Actuaries style themselves as “the people who make financial sense of the future”. They calculate the odds of this or that happening, and the financial consequences for their clients, often large insurance companies.

It is work that makes them much in demand, with salaries of pound;70,000 commonplace, and plenty of jobs advertised at around pound;120,000 a year or more.

Richard Purdue, 54, is an actuary with the Aon Consulting Group, where he is responsible for advising the trustees of pension funds covering 5,000 pensioners and employees in everything from tiny, family firms to household-name international concerns.

He credits FE with “raising my game, getting me to adjust my sights, and enabling me to do something that I otherwise would not have done”.

Mr Purdue, whose late father ran a scrap metal business, left Luton grammar school at 18 with two C grade A-levels in pure and applied maths, “not enough to get me into a redbrick university”. All he knew was that he liked maths, and he also liked the sound of a newish course offered by the then Enfield College of Technology. “It was business mathematics, which offered a practical approach to maths, and though I didn’t know it at the time, covered a number of the subject areas in which actuaries have to be trained including statistics, econometrics, economics and numerical method,” he says.

“We also studied operations research, and for my year in industry I was sent to the operations research department at Strand Hotels. I still didn’t know what I wanted to do, but my boss at Strand suggested I check out actuarial work, so I did. I thought ‘I could do this’, so I got a job with an insurance company, and enrolled as a student with the institute of actuaries.”

These days, most people enter the profession via an actuarial or other maths-related degree. Mr Purdue secured exemption from some parts of the institute’s rigorous course, qualified, and is now established in this exclusive profession. “The money is good, but that alone isn’t the reason I went for it,” he says. “You don’t know what hard work is before you sign up for the IoA qualification course, and the work itself is demanding in time, energy and constant challenges.”

Contemporary challenges include dealing with the effects of the fall in the stock market, in which pension funds invest, as well as the constant introduction of new legislation. Richard Purdue, however, insists: “You do feel you’re helping people.

“Actuaries like myself work for the trustees of the pensions funds and for the companies who pay into them; we advise on whether there’s enough in the fund to meet commitments, and if not, what to do about it. And while we’re not in direct contact with a scheme’s pensioners and members, we are helping to provide them with the best possible pension in the most efficient way.”

An actuary in Mr Purdue’s line of work has to “make sense of the future”, whether he or she likes that future or not. Few are happy about pensions these days, other than fat cats in business and politics: so what is his advice to FE teachers and administrators?

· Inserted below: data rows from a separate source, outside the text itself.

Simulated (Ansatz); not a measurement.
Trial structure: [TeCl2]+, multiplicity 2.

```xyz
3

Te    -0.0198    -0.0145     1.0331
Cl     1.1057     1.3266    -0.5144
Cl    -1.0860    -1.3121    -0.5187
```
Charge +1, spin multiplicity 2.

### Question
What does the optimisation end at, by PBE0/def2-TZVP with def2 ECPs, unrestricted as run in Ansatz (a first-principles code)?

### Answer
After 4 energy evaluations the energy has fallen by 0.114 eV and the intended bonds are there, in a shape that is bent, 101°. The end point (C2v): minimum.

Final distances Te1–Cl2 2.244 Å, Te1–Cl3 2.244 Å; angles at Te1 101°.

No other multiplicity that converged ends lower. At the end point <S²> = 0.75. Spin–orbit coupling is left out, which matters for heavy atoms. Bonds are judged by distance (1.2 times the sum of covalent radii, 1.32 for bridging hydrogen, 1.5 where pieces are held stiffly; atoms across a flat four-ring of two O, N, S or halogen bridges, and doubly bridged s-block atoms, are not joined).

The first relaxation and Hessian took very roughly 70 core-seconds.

Mr Purdue, whose wife Susan teaches at Silsoe lower school, Bedfordshire, says: “My advice is that if you’re in the Teachers’ Superannuation Scheme, stay in it and consider making some additional payments - not so much that you can’t live now, but enough to make sure you have as comfortable a retirement as possible. We’re all living longer, and with pension fund assets not being worth what they were, pensions are becoming more expensive to provide.”